February 3, 2014 at 10:47 pm
Jeff Moden (2/3/2014)
This guy isn't the only person of such ilk when it comes to indexes. I also see that Brent Ozar published an article about what a waste of time it is to even REORGANIZE indexes. While I, again, see some merit in his proposal, I don't believe that enough testing has been done to make it a standard practice where I work.
That is one I completely disagree with, and I have good solid reasons as to why. Tony tried arguing that one with me, not budging.
Gail Shaw
Microsoft Certified Master: SQL Server, MVP, M.Sc (Comp Sci)

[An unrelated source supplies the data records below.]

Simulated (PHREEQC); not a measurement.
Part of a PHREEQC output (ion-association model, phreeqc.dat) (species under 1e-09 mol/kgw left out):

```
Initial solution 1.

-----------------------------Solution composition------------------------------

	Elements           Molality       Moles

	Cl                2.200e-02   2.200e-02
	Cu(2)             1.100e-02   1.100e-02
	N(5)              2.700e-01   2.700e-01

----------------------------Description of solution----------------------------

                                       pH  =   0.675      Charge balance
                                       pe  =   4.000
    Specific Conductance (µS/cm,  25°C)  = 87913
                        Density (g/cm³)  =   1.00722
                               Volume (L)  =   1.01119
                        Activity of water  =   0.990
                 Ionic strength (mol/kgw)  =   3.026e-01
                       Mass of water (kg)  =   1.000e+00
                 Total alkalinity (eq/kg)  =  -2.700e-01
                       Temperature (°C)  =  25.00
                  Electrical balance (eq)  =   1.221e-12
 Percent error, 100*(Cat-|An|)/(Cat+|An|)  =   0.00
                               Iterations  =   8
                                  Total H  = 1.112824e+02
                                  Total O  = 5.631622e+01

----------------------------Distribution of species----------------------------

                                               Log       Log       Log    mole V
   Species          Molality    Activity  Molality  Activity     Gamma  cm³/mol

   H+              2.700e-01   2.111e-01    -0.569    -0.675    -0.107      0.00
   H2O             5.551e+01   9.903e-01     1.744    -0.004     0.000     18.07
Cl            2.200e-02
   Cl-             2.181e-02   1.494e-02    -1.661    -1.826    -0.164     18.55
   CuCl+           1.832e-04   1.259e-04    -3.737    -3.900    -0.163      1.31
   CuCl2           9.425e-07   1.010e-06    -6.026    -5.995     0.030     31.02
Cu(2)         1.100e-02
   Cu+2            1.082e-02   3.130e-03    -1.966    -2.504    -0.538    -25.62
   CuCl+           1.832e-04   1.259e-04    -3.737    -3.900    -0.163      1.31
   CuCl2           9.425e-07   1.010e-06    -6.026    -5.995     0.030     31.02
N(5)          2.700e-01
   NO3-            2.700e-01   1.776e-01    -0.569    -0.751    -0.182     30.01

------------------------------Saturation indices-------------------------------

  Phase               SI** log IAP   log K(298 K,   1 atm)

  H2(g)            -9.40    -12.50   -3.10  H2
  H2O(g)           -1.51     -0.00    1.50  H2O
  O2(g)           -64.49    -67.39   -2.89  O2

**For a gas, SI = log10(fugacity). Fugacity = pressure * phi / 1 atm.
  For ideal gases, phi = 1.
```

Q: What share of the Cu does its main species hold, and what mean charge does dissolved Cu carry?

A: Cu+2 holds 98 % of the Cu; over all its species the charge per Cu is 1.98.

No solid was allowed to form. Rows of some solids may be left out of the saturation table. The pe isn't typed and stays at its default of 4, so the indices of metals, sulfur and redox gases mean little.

SQL In The Wild: Discussions on DB performance with occasional diversions into recoverability
February 4, 2014 at 2:39 am
L' Eomot Inversé (2/3/2014)
If I believed that I would be be leaping in with a better hash join that had a much greater probability of having clashes to deal with - it's pretty easy to handle clashes, and clashes at a much higher rate than likely guid clashes cost very little to handle in a join, and getting the probability down to that of guid clashes will cost more overall (including having a much longer hash to compare).
The hash equi-join can cheaply do a real equality check on the matching hash values, but I'm not sure the anti hash equi-join would do, or you'd have to re-check the entire non-matching side again against every row in the other side of the join. I'd assumed this used a hashing algorithm with a low, but non-zero probability of collision (I may be wrong here!).
L' Eomot Inversé (2/3/2014)
CPUs, Memory and storage all work with similar odds of undetectable mutation/corruption.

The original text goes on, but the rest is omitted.